How to Move Forward When You’re Out of Work and Feeling Lost
Feel the feels.
Likely you will experience a range of feelings. Allow yourself to sit in it. You may find yourself grieving. This is natural; after all, something that was a significant part of your life has come to an end.
Elisabeth Kubler-Ross made famous the five stages of grief: denial, anger, bargaining, depression, and acceptance. Recognizing these stages can help with the coping process.
Breathe. Do yoga. Meditate. Write in a journal. Create a vision board. This will help ground and center you and soon enough, you will start having clarity about how to move forward.
Your tribe will always be your tribe.
Connect with friends and family. Let people know what’s going on. Your tribe will rally and embrace you no matter where in the world they are—or you are. They will love you, encourage you, help you, and still think you’re great, even when you don’t. They will drag you out of the house, drink a cup of tea with you over a video call, and make sure you get to that yoga class. As tough as it is, talking about it helps.
Ask for help.
As a fairly independent person, I find asking for help uncomfortable. In the spirit of “be comfortable with being uncomfortable,” I reached out to my network and asked for help.
One particular situation will always stick with me: I called someone I’d met at an event and told him the news. He asked me to call him back the following week so he could think about suitable connections. Sure enough, the next week, he was ready with a list of ten people that would be valuable to connect with. This blew my mind. He spent time in the following weeks crafting up personalized emails and making introductions. This was a reminder of the human spirit. People want to help—ask!
Create a routine.
Not having to wake up and be somewhere messed with my routine. Having a routine can help anchor us, while providing structure, building good habits, and creating efficiency.
I found it helpful to design a new routine.
I woke up at the same time every morning, did an hour of physical activity, meditated, and created a to-do list for the day.
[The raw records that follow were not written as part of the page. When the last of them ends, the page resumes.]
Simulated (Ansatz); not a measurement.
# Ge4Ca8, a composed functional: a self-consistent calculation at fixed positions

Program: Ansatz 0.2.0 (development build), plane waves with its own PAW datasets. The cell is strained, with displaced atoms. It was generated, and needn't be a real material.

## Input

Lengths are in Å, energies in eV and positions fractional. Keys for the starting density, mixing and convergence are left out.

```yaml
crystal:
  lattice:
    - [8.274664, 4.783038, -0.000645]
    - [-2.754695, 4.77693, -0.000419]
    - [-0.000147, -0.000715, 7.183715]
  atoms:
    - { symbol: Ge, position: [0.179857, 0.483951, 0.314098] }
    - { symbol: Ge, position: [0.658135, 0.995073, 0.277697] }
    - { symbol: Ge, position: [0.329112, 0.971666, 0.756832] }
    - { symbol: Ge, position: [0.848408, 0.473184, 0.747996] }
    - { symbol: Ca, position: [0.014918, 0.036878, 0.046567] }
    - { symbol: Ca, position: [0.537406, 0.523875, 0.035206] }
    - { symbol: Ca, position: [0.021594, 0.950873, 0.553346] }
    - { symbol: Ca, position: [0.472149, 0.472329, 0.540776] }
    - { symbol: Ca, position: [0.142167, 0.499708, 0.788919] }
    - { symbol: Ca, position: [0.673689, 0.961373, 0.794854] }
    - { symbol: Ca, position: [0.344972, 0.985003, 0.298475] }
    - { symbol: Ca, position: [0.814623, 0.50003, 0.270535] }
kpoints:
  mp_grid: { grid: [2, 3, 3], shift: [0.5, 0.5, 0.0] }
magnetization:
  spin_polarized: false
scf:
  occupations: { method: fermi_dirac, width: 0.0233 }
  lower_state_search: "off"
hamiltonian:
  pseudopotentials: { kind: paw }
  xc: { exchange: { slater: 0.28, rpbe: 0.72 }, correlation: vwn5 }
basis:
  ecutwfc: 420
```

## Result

I found a neighborhood coffee shop that became my “office.” When I was not out meeting someone, I would go to the coffee shop and work on applications, networking requests, learning modules, goals, and volunteer projects.
I ended my “work day” around the same time daily and would have an evening activity lined up. This helped me have structure, kept my mind engaged, and ensured I was making connections.
When a job loss hits, it is easy to feel as though your purpose has been lost too. A way to counter this is to set goals and reflect.
Setting goals helps provide clarity and gives focus, motivation, and accountabilities. Examples of goals could be setting up a meeting or two per week, fixing up your CV, applying to two jobs weekly, or getting involved in volunteer work.
Goals give you something to work toward, and at the end of the week you can take stock of what you’ve completed and feel a sense of accomplishment. Taking the time to reflect allows you to see your progress and be grateful for the support you have received, and it also gives you something to build on.
Create a personal board of directors (PBOD).
This was a concept introduced to me a few years ago by one of the members of my own PBOD. They’re a trusted group of people who you can turn to for advice, who will share helpful resources and offer different viewpoints.
As Lisa Barrington explains in her article, Everyone Needs A Personal Board Of Directors, “Your PBOD exists to act as a sounding board, to advise you and to provide you with feedback on your life decisions, opportunities, and challenges. They provide you with unfiltered feedback that you can’t necessarily get from colleagues or friends.”
Companies are careful to select their board of directors, and you should be too. Some roles you may want to consider are: an accountability partner, someone who will ask the tough questions, one of your biggest fans, a connector, and a mentor.
Your PBOD does not have to meet all together. You just have to stay connected to all of them regularly. I speak with at least one member of my PBOD weekly. It helps keep me on track and provides pushes me to think differently.
This can be a time filled with high highs and low lows. Take time to play. Laughter and play release endorphins in the brain. As stated on NPR’s podcast All Things Considered, adults play for many important reasons: building community, keeping the mind sharp, and keeping close the ones you love.
Explore the city you’re in—check out all of the free things you can do. Spend time outside. Go on a vacation for a few days. It can help you gain perspective and reconnect you to what’s important.
According to Dr. Stuart Brown, Founder of National Institute for Play, “What you begin to see when there’s major play deprivation in an otherwise competent adult is that they’re not much fun to be around.” Put yourself out there. Talk to strangers. Say yes. Have adventures.
Yes, this sounds counterintuitive. You’re walking into the unknown, what’s there to celebrate?
It’s not every day you get to put life on pause and recalibrate. Be grateful for the downtime. Think of this time as a gift. Be thankful for the experiences the job gave you. Celebrate the success and the struggles. Embrace the lessons—you will take these with you as you move forward. Be thankful for the relationships you formed and the people who helped you and will help you.
While this period in life may sting, remember, it’s temporary.
Take this opportunity to hit the pause button, reflect on what’s important, renew and build your network, and set new goals.